Kaufman is, far and away, one of the best and most original screenwriters of his generation, and one of my all time favourites. His influence on me comes through more in what I endeavor my writing to be more than what my writing would be on a page, which perhaps sounds redundant, but I feel it makes some sense.
I couldn’t think of a better image than the above one to show quite how original Kaufman can be. The image shows a scene from Being John Malkovich, which, along with Adaptation served as my introduction to Kaufman’s work. The scene is simple – John Malkovich travels through a portal into his own head, and everyone around him has his face, and can only say the word “Malkovich”. Yes, it’s slightly… Odd, to say the least, but it’s also staggeringly original, especially when compared to saturated studio fare that comes out with such frequency. Original writing is inspirational for a simple reason – it allows one to aspire to be original, which, as a writer, is one of the best things you can do.

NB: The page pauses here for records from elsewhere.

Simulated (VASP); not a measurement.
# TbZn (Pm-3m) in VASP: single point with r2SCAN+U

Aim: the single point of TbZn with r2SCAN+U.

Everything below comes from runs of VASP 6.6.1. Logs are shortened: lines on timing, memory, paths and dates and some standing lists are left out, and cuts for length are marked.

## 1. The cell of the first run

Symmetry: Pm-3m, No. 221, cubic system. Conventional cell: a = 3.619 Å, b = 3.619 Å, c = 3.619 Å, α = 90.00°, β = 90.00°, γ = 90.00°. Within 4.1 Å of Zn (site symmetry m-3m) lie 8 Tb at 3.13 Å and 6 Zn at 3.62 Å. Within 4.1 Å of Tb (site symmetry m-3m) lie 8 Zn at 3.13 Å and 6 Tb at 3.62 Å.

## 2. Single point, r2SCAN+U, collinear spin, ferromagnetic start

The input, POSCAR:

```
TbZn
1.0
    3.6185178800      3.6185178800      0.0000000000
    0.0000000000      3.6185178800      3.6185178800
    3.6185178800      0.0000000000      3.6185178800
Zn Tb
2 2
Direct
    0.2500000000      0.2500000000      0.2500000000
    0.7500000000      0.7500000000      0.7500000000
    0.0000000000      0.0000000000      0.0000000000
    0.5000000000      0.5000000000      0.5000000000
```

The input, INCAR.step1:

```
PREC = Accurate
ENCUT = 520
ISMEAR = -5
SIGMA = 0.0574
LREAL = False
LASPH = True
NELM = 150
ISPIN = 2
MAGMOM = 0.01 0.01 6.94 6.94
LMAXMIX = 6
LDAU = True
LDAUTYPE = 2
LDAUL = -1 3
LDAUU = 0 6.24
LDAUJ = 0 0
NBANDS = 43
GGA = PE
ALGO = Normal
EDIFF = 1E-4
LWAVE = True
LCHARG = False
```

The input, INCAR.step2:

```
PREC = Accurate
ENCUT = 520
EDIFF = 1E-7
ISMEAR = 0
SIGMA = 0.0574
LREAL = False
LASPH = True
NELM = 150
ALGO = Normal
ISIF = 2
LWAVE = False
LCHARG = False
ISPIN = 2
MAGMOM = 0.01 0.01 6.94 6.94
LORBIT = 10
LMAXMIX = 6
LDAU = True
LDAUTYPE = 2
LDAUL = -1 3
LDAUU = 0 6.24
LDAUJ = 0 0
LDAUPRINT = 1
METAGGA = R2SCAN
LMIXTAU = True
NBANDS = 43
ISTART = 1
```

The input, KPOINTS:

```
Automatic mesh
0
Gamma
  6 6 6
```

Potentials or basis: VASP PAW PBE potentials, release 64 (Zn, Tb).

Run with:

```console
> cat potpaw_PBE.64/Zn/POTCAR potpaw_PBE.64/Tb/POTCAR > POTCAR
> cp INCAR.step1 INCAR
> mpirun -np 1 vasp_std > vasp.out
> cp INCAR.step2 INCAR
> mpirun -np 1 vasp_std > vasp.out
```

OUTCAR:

In both Synecdoche, New York (left) and Adaptation (right), Kaufman explores metafiction. It’s a difficult concept to describe (having a story within another story I guess you could say), and even more difficult one to write. For instance, Synecdoche… tells the story of a playwright (Phillip Seymour Hoffman) writing a play about life. His life, everyone’s life, just… Life. And it’s done masterfully, the play is not just a subplot, but a reality, a fully fledged story of its own. And metafiction is inspiring for a handful of different reasons, it’s originality (something that’ll be revisited several times I imagine), its intelligence and such. It is also a testament to the skill of the writer in question, and Kaufman does so masterfully. For its breadth, complexity and countless reasons, metafiction inspires me as it simply gives a window to explore something else entirely through what it is that’s also being written.
Characters playing the writer
I’ll admit that it seems vain and, yes, narcissistic to be influenced by such a concept, but I can’t help but be fascinated it. After all, it’s been done before in films like All That Jazz, and Kaufman captures it just as well as someone like Fosse does. With Adaptation, Kaufman presents a bizarre, almost semi-autobiographical account of his attempts to adapt The Orchid Thief with his (fictional) twin brother. However, where Fosse use an author avatar, Kaufman takes it a step further uses the author – literally. Charlie Kaufman is a character in Adaptation. I’ve already admitted its an arrogant point of influence, but I can’t help but wonder, hyperbole, false modest, arrogance and all of that aside – how would I write myself? Not an avatar of myself, but literally myself. Adaptation showed it was more than possible, so, only time will tell if I find myself as a character within a script of my own.